Large Stochastic Dynamical Models

in Non-Equilibrium Statistical Physics

ANR project, 2016-2020

Acronym: LSD



Project coordinators:

Stefano Olla (CEREMADE, Paris Dauphine)
Thierry Bodineau (CMAP, Ecole Polytechnique)
Fabio Toninelli (CNRS and Université Lyon 1)


  • Scientific Themes

  • Macroscopic transport phenomena

    One of our goals is to understand how macroscopic evolution equations arise from microscopic dynamics after a coarse graining and a proper rescaling of space and time. We are interested in the properties of the stationary non-equilibrium states. We study the corresponding transport coefficients, e.g. thermal conductivity, and the superdiffusion arising when these coefficients diverge in low dimensional systems. We also analyze the fluctuations and the large deviations around the limit macroscopic behavior.

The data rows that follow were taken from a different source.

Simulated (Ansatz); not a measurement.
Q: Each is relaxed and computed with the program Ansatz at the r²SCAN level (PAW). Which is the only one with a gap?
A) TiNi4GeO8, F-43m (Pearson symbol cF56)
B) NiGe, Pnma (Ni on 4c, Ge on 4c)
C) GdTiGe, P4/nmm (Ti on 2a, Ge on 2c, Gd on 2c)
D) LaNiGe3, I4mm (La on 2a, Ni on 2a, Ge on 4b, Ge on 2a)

    Slow and disordered dynamics

    In some physical systems, like glasses, the dynamics are so slow that these systems never reach equilibrium within observable time scales. These dynamics play a key role in non-equilibrium physics and we study three types of models where dynamical slowdown has very different origins: geometric constraints, condensation and disorder.

    Interface dynamics and KPZ equation

    Interface dynamics are ubiquitous in non- equilibrium statistical mechanics, in modeling the evolution of phase boundaries, growth models, etc. According to the scale one is interested in, they can be effectively described via deterministic PDEs of mean-curvature type or by (highly singular) stochastic PDEs. Both regimes pose challenging mathematical questions. Growth models are intimately related to the asymmetric lattice gases out of equilibrium.